Last year was your most successful festival to date, what plans do you have to make it even bigger and better this year?

Traditionally most Oxjams host about four venues at their headline event, sometimes less. Last year Oxjam Sheffield had eight venues on the night as well as a whole host of lead-up events, from gigs stretching further than the city centre and partnerships with other organisations on the Sheffield music scene, to firewalks, a film night, abseils and a local craft market. We made a lot of great connections last year that we’d love to revisit and had a host of new ideas we’d love to put into action. We made an incredible £6,000 for Oxfam in 2015 so our sights are set high!

Which upcoming Oxjam events are you most excited about?

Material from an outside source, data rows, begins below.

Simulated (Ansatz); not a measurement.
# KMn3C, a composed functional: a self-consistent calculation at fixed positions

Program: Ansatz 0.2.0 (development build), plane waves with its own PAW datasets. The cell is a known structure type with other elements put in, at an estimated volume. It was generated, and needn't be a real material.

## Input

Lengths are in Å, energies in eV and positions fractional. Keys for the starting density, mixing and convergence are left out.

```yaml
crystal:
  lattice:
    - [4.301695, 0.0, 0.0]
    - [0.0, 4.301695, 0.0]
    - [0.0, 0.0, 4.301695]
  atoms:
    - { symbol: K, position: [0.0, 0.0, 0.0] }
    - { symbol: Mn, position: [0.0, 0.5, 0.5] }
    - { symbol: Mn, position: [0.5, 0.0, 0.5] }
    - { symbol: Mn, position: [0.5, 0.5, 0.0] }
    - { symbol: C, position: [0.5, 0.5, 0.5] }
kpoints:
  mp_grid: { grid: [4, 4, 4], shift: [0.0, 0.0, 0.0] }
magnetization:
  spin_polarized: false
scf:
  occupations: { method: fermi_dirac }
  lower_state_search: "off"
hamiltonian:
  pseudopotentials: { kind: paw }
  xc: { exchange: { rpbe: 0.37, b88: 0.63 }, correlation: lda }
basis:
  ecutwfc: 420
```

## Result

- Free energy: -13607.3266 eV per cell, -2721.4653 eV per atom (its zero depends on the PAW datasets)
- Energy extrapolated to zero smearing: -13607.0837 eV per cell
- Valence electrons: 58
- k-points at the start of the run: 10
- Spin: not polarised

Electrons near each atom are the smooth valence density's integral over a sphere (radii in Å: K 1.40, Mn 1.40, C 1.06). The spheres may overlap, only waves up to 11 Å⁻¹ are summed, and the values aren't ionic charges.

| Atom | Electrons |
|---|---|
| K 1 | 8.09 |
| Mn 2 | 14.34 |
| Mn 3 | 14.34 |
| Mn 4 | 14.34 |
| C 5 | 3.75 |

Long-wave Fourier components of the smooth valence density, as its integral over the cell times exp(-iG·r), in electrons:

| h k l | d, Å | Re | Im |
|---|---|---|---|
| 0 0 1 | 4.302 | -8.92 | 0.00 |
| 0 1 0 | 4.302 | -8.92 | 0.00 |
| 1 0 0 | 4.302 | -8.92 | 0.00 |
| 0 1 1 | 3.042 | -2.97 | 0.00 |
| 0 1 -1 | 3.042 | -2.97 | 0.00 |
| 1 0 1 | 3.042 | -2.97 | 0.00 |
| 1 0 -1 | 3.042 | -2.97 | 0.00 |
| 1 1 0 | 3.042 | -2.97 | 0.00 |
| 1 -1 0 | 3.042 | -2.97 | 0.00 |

We’re at that exciting stage where nothing is set in stone yet, so seeing where old and new connections take us is really electrifying. Everyone who gets involved in Oxjam Sheffield cares about the local music scene and the whole festival is planned and executed by people who are really passionate about what they’re doing. We put on a range of events in the run-up to the festival but I’d have to say that the festival itself is my absolute favourite – to have so many venues with so many different genres and mixes of people gives you a real rush and means you can indulge whichever musical mood you happen to be feeling at the time. Previous Oxjam Sheffield acts have included Drenge and Nai Harvest so you never know what our acts will go on to do next.


How can people get involved in Oxjam?

There are lots of ways to get involved, it depends what you want to do! We’re always looking for people to join our team of organisers either as coordinators or assistants depending on how much you want to commit. We’d love to link up with people interested in putting on their own one-off events or anyone in the music industry who wants to get involved, whether they’re in a band, know about music tech or are a whizz at promoting. We also recruit extra volunteers who just want to help out on the day. But everyone can help by buying a ticket, telling your friends, liking us on Facebook and chucking a quid in one of our buckets if you see us at an event. It all adds up and goes towards the incredible work that Oxfam does, and helps us show the world what a generous bunch of people Sheffield folk are!